Luebke notes the upcoming upgrades and the installation of the new video score clock are other examples of the facility building for the future.
“It shows a commitment on the Keystone Centre’s part and certainly from the board of directors’ part to try to upgrade the facility and maintain the facility to a level that is appropriate for a Western Hockey League team.”
Jacobson acknowledged the building serves a lot more than just his team, and the new lease had to reflect that fact.
“This facility is not only for the Wheat Kings or Brandon, it’s a provincial building or even people from across Canada coming to the Winter Fair,” Jacobson said. “Everybody will enjoy this.”
Luebke served as the Wheat Kings broadcaster for more than two decades and now is involved with the Keystone Centre, so he has seen things from both sides of the equation. He said the facility is well aware the Wheat Kings help bring other events to the Keystone Centre with their high visibility.
“We recognize the importance the Wheat Kings have for our facility,” Luebke said. “I think this lease agreement also shows the Wheat Kings understand how important it is to be a good partner with the Keystone Centre.”

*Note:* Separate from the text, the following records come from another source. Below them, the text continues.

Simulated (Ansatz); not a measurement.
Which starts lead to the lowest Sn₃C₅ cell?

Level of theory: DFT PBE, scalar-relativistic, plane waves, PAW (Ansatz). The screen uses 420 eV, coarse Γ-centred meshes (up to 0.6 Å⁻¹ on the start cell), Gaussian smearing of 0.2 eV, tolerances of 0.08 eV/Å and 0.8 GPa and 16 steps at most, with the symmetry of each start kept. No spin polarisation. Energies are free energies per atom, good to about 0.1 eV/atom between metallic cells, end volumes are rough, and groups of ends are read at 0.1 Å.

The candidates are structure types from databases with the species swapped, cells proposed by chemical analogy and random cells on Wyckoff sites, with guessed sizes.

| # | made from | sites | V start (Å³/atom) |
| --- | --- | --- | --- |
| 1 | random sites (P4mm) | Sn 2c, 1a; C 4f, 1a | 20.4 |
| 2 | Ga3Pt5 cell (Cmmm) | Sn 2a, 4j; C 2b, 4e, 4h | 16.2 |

Lawrence said it’s nice to have the deal done with one of their primary tenants. She appreciates that it was an amicable experience that will benefit both parties.
“It was a great feeling,” Lawrence said. “We went back and forth, and I don’t think there was ever harsh words. Did we disagree? Of course, we’re in negotiations. But I think we came to a really good understanding and also built a really good partnership.
“Going forward, I see that flourishing and growing.”